After my unintentional break in posting of the past week, here are my thoughts on the new paper in Science by Marian Vanhaeren and colleagues about pierced shells at two ca. 100kya Middle Paleolithic sites in Algeria and Israel. The study describes three pierced Nassarius globulus shells, two from the Levantine Mousterian site of Skūhl, the other from the Aterian site of Oued Djebbana. The authors argue that these shells demonstrate “deliberate selection and transport by humans for symbolic use” (Vanhaeren et al. 2006:1785), and that they therefore provide evidence for symbolic behavior even earlier than the much vaunted finds from Blombos. As is usual of Vanhaeren and d’Errico’s work (they’re the two lead authors), this paper is an analytically solid, well-written and largely convincing study. And it finally puts to rest the idea that the shells from Qafzeh are indicative of ornament-use (Vanhaeren et al. 2006:1785), an argument which some researchers have used repeatedly to argue for the symbolic capacity of that site’s modern humans despite having no convincing empirical data to support this (e.g., Mellars 2005, 2006).
After a few sentence summarizing our knowledge of the earliest credible beads, they briefly describe the sites where the shells were found. Skūhl is dated to about 100-135kya, while Oued Djebbana is dated to “perhaps 90,000 bp” on the basis of recent dates for other Aterian assemblages that suggest it’s much older than previously thought (Wrinn et al. 2003; Cremaschi et al. 1998). Both sites were excavated in the 20’s or 30’s, using pretty roughshod methods, and their stratigraphy is to a certain degree unclear.
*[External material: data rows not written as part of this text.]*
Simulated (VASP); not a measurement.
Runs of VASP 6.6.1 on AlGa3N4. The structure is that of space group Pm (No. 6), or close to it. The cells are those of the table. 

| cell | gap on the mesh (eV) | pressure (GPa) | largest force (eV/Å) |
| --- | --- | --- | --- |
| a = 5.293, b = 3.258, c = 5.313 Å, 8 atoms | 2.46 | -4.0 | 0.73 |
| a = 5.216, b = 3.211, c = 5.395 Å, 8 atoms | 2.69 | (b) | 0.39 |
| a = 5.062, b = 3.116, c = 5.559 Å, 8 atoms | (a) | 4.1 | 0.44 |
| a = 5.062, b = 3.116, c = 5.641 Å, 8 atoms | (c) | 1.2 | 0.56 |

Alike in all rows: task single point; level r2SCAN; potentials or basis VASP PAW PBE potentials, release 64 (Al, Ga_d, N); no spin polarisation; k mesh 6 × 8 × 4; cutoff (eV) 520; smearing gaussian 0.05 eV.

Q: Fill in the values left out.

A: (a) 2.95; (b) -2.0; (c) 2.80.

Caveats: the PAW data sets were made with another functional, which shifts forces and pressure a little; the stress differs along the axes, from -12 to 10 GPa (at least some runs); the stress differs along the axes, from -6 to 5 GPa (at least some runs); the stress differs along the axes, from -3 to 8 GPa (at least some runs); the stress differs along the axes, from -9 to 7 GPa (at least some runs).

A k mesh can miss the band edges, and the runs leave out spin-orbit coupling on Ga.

Now, I am not so much unconvinced by the analysis of those pieces – they clearly appear to have been intentionally selected and pierced shells, and at Skūhl, they are clearly associated with the modern human bearing level – as I am by some of the interpretations that the authors propose of those artifacts. Clearly, the most likely explanation for the presence of these artifacts at the two sites and their distinctive morphology is that they were used as suspended beads, likely as ornaments. What does strike me as odd is that the authors interpret these three shells “support the hypothesis that a long-lasting and widespread beadworking tradition existed in Africa and the Levant well before the arrival of anatomically modern humans in Europe.” (Vanhaeren et al. 2006:1788; my emphasis). Here, the question is one of the quantitative sufficiency of the data and of interpretive coherence. As concerns the quantitative sufficiency of their argument, let’s remember that we are talking here about three beads from two sites separated by thousands of kilometers and, potentially, thousands of years. Three pierced shells are hardly what you would expect as archaeological evidence of a continuous, well-developed and widespread, especially if their putative advantage lies in communicating information about group identity, social status or what have you. Plainly put, at Skūhl, you have two pierced shells for about ten documented individuals, hardly what you would expect if ornamentation was widespread in that group. Admittedly, Garrod mentions the presence of more shells and more species in the Skūhl desposits, but of all the shells found at the Natural History Museum, only Nassarius globulus were intentionally pierced. It would have been interesting to know how many of the shells belonging to that species there were in total, to better evaluate the statistical unusualness of the two pierced ones.
Much the same can be said of the single pierced shell from Oued Djebbana. Does one pierced shell a widespread tradition of ornamentation make? It is interesting here to contrast the evidence presented by Vanhaeren and colleagues in light of the two chronologically-closest pierced shell assemblages reported in the literature, namely that from Blombos (see Henshilwood et al. 2004, ca. 65 kya) and that from Üçağızlı (see Kuhn et al. 2001, ca. 41 kya). At Blombos, the comparatively small excavated area of the deposits yielded 41 pierced shells, while they number in the hundreds (though only 58 in the earliest UP level) at Üçağızlı . Like so many other aspects from Blombos, the pierced shells there stand as the sole empirically well-studied assemblage of this kind of evidence of that age in the MSA, being separated by some 25,000 years and several thousand kilometers from that of Enkapune Ya Muto, in Kenya (Ambrose 1998). The Blombos case undoubtedly represents a credible body of evidence recovered from a well-documented archaeological context, and with 41 specimens, they do seem to attest that, at that moment in time and at that site at least, there was socially-mediated use of pierced shells as ornaments. At Üçağızlı, the hundreds of documented pierced shells (along with the ones from the nearby site of Ksar' Akil) indicate a widespread behavior in that area and at that time, one which the authors link to the need to visually express social information at long-distance as a result of some form of demographic in the region. The abundance of pierced shells from that area and time period makes this scenario imminently credible. Perhaps not coincidentally, these two sites area also putatively attributed to modern humans although fossils from both sites are unknown so far.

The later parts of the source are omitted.